Finally, numerous goods which their owners have not the smallest intention of selling, are estimated by their exchange value. In frustration we may make use of the example which Bohm-Bawerk, who was the first to examine this particular instance, gives in his Werth (p. 37). A poor man values his overcoat on account of the use he expects from it as a defence against cold, knowing well that, should he lose the coat, he will be exposed to all the severity of the winter weather, as he does not possess sufficient means to purchase another. Even to a man in better circumstances the loss of his overcoat would be a loss;but in this case it could and would be replaced at the price of making another. The rich man, therefore, will not value his coat according to its utility, but according to the cost of procuring it; in his estimation this cost will stand lower than the utility, and to that cost he can always reduce the injury he suffers from its loss. Cases of this kind of valuation by exchange value are innumerable. All household goods which, when lost or stolen, can be replaced by purchase are thus valued. Here we see that the proximate basis for valuation is the market price at which the purchase can he made, while the ultimate basis is again a use value; that, namely, which is anticipated in the valuation of the purchase price.(5*) To sum up. The exchange value which we have here explained is that value which is ascribed to goods, either by reason of the owners' intention to sell them, or because of the possibility of replacing them by purchase. More briefly stated, it is that value which attaches to goods on account of an anticipated act of exchange. Exchange value in this sense and use value are of the same nature; the former is derived from the latter, and is one of its forms of development. Both forms of value follow the same general laws;both are subjective; and the amount of both varies according to personal circumstances. The price of an article never completely expresses the exchange value it has for its owner. This depends further upon the "personal equation" of money to him.

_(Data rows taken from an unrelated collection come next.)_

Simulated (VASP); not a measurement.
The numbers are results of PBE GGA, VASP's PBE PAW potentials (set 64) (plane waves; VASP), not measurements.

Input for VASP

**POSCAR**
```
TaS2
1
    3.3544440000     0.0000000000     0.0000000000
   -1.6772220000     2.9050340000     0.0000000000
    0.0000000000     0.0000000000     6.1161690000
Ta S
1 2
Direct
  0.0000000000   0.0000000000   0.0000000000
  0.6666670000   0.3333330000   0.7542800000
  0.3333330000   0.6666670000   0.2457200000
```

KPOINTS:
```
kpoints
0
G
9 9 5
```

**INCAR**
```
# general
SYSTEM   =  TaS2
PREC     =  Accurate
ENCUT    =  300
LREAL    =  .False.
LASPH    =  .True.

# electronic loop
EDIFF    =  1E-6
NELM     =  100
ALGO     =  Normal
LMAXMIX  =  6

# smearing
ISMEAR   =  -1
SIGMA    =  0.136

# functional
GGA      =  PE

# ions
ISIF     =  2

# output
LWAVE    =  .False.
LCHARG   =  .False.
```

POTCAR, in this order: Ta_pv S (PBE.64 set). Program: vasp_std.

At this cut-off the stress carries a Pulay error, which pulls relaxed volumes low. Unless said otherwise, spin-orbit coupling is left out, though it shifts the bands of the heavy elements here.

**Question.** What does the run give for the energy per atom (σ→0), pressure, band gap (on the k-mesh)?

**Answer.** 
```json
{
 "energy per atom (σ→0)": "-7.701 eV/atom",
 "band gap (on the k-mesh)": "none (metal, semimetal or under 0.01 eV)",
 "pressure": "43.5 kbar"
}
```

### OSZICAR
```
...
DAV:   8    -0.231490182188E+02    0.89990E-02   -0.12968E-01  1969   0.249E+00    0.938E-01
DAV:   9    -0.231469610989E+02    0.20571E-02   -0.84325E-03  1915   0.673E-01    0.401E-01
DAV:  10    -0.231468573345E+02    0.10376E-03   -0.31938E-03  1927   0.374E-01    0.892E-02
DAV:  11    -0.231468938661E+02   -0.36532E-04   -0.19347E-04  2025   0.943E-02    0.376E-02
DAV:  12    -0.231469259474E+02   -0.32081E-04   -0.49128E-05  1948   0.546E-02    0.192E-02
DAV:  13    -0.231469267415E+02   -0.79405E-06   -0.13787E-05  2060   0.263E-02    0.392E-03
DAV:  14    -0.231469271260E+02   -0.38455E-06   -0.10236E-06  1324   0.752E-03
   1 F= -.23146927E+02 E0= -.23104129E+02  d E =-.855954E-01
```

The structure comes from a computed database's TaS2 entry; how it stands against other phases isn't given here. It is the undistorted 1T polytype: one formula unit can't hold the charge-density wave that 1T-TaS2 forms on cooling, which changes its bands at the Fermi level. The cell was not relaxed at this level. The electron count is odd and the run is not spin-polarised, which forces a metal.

Subjective exchange value cannot be absent in any individual economy without causing the greatest confusion in all its exchange relations. The "personal equation" of money is indispensable in every economy, in order that we may weigh against each other goods estimated according to their use value, and goods estimated according to their exchange value. Without it no expenditure, no purchase, no sale could be logically made. The poor man could not enter the market as a poor man, nor the rich man as a rich. Every separate act of exchange depends upon it, and thus not only the regulation of individual economies, but the whole of exchange depends upon it.

It is most wonderful that a fact of such universal practice, and of so great importance, has, until quite lately, been almost entirely neglected by theory. Menger was the first to give it a clear theoretical explanation, and to adopt it in his system; and it is not the least of his many services to economics.

NOTES:

1. Or, as we say simply, in purchase of goods -- money and goods being generally thought of as in opposition to each other.

2. For instance, the value of a shilling to me depends (1) on the number of shillings I have to spend; (2) on what and how much Ican buy in the shops for a shilling; (3) on what use I can make of the shilling's worth of goods when I get them -- which, again, depends (a) on how much I have of similar goods already; and (b)on my natural or acquired capacity of consuming or employing such goods. -- W.S.

3. See Jevons, p. 152.

4. Of course the author does not mean that the consideration of possible personal use of his goods ever comes into the mind of the maker or merchant who supplies the market. Their "use" to him is their "exchange." Wieser is only making out the logical point that even goods made for sale would not be estimated at their exchange value if it were not that the personal use is less than the exchange use. -- W.S.

5. On the change of motive which results from this in the conflict of price, see Bohm-Bawerk's Werth (p. 515). I may perhaps be allowed to point out that in my Ursprung des Werthes (p. 185) I alluded briefly to the case described above.